[Editor’s Note: Mother Evelyn Muhammad, a wife of the Most Honorable Elijah Muhammad, returned to Allah, September 25, 2025. Her life, legacy and contributions to the Nation of Islam will go down in history. The Final Call is pleased to share portions of an exclusive interview from May 14, 2014, that Mother Evelyn gave to Hurt2Healing magazine published by Sister Ebony S. Muhammad.]
Ebony S. Muhammad (EM): Tell me about the first time you heard the Teachings of the Most Honorable Elijah Muhammad. How old were you and what was going on in your life at that time?

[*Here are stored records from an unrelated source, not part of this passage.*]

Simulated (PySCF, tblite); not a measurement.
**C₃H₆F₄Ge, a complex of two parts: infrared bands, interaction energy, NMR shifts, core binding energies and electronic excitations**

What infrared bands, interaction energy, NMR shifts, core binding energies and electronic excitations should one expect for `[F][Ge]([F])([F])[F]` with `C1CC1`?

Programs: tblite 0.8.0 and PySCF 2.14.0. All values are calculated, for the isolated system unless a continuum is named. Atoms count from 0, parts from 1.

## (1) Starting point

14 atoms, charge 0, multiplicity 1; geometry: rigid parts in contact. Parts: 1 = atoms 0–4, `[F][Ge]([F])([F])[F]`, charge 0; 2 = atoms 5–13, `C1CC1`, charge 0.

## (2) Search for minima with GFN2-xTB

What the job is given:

Mother Evelyn Muhammad (MEM): I’m from Boston, Massachusetts, and I believe it was 1952. My brother, who is about a year and a half older than me, is a musician. I was also studying classical music at the time. He came to me one day and told me about these Muslims. Now, at that time you had musicians that came from all over to play in some of the Boston night clubs, especially from New York. My brother knew some of them and used to play with them. So he was telling me about this husband and wife that he met who he wanted to introduce me to. Some of the musicians, the ones from New York, used to smoke pot, and I told him, “No, I don’t want to meet them”! He replied that they were Muslims and not into that kind of stuff. So he introduced me to the couple, and they were such a beautiful couple. They were followers of the Honorable Elijah Muhammad. They came from Ohio. After meeting them I became interested. In high school we read a little bit about Muhammad and all of his wives, but I really wasn’t quite familiar with Islam. My brother wasn’t either, but he knew that it wasn’t like the foreign Muslims. At the time there was a small group of Muslim followers of the Honorable Elijah Muhammad in Boston, and they met in someone’s apartment or maybe sat down and conversed at a restaurant.
I went to one of the meetings, and I met a sister there who was a friend of Sister Hilda. Sister Hilda was the sister of Brother Malcolm [X]. So, we became close and she began teaching me about the Honorable Elijah Muhammad and the Nation of Islam. I really became interested in it. She told me that her brother, Malcolm, was in prison outside of Boston and he was about to come out in about four or five months. I stayed close to these two sisters as they were teaching me about the Honorable Elijah Muhammad and the Nation of Islam. She introduced me to her younger brother, Wesley, and another brother Isaac from Detroit. I’ve never met anyone like that. Well, I hardly ever went out of the house (laughing).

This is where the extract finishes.